So to be clear, I haven’t had much by way of powerful, personal pro-scouting sentiments over the years, and I have no personal agenda here. I’ve just read about how much good the organization has done for so many girls over the years, and I know that girls these days can use all the opportunities to develop self-esteem, leadership skills, and a capacity for volunteerism and benevolence that they can get.
And hey, I like Thin Mints. Probably a little too much.
Vintage Girl Scout handbooks, Plundered Patina on Etsy
I’ve also watched closely through the decades as inclusivity issues in scouting have become far more complex and profound than the rejection of pants, and I can’t imagine what it’s like trying to be a major national do-good organization for kids in such polarizing political times.
So I may be a little behind on the news while on vacation this past week, but I was riveted by the recent story about the Girl Scouts of Western Washington reinforcing their policy of providing true acceptance and community for every girl by rejecting a $100,000 donation from a donor (or as I’d like to think of him/her, bigoted jerkface) that came with strings attached: I’ll give you the money but you can’t let in any transgendered scouts.

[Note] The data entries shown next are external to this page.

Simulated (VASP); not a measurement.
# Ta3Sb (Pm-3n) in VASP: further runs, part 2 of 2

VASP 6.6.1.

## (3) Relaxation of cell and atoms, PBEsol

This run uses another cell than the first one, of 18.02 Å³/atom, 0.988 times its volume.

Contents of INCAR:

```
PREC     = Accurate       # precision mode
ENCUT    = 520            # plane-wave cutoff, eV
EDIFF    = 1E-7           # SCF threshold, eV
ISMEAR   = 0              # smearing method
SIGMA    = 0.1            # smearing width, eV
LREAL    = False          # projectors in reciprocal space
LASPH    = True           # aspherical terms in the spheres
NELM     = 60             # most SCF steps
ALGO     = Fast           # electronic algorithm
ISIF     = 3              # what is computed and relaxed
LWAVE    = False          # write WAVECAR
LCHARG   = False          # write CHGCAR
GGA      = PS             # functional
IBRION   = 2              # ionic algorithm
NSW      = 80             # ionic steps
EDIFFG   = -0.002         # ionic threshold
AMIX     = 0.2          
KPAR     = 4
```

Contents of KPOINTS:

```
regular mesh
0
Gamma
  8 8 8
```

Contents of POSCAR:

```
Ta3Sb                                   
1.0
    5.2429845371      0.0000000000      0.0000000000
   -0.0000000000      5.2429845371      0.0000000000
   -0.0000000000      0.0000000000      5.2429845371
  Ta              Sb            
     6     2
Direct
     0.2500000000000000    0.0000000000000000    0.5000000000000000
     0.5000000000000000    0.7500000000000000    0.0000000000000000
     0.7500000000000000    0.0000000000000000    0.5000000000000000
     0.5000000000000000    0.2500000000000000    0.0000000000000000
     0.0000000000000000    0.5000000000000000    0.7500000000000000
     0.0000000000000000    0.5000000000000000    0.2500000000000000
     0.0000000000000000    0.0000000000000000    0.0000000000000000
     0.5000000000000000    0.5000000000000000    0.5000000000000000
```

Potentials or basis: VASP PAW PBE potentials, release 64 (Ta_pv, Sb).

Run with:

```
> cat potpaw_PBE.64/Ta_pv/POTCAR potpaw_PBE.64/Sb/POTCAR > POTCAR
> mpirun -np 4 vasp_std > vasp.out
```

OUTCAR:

As Leslie Lagerstrom wrote in Huffpost, this donor tried to dictate discrimination with a financial gift. Discrimination of kids.
Kids!
Wow.
But the Girl Scouts of Western Washington, in a huge act of bravery and decency, were all, no way (bigoted jerkface) donor…we’re for EVERY girl. And if you looked at our FAQ, you’d know that if a child is recognized by her family and community as a girl and lives culturally as a girl, then we serve her. So you keep your (gross) money and we’ll just go on being awesome and inclusive and if you’ll excuse us, we’ve got some community service badges to hand out.
I don’t even think they’d make a transgendered girl wear a dress if she didn’t want to these days. So, progress.
What’s just as amazing to me though — because any organization saying no to 100 grand these days is jaw-droppingly amazing — is that as of today, the Indiegogo Girl Scouts is #ForEVERYgirl campaign has already recouped the money three-fold.
$327,000 raised so far. All in the name of inclusion and support for all girls.
It makes me tear up with joy.
Maybe, like me, the donors have read the stories: A mom of a transgendered five-year-old son accepting him for who he is. The 11-year old transgender girl who wrote a letter to Obama called “Sadie’s Dream.” Or on the other side, so many heartbreakingly tragic stories like the suicide of teen Leelah Acorn who was never accepted at all. Or the real Brandon Teena story, which inspired the Oscar-winning Boys Don’t Cry.
Or maybe, as we grow as people and progress as a society, we simply have more and more experience with “different” kids which helps us better hone our skills of compassion and understanding. Even when it’s hard. Even when we don’t entirely understand.
Marc Jacobs 2012 two daddies tee for the Human Rights Campaign
For those children out there who are “different” in some way, whatever that difference may be, we’ve always tried to support them here. I hope we’ve done a good job, if not a perfect one.
We look for features that acknowledge adopted children. Biracial children. Differently abled children. Children in blended families. Children with single parents. Children with same-sex parents. Homeschooled children. Military families. Stay-at-home dads. Parents with more than 2.3 children. (Maybe even a lot more.) Girls who like action figures. Boys who like dolls. And we intend to keep doing that here, and hopefully getting better about how we talk about it all.
We are all still learning. I know I am.
I mean at this point, is there any “traditional” family at all? I feel like in some way, we can look at something about our own families that isn’t necessarily the norm or the majority.
I get pitches about clothes for my son, though I only have two daughters. I receive tips for keeping my yard lush and green, while living in a Brooklyn apartment building. I get emails that quote scripture, despite the fact that I’m not of the Christian faith. We get suggestions from marketers about what to get our husbands for Father’s Day, while not all of us around here have husbands. Yep, lots and lots and looooots of pitches mentioning my husband. Or my marriage. Or my wedding. None of which I’ve ever had, as someone who had children by choice through a committed, long-term relationship that ended a few years ago.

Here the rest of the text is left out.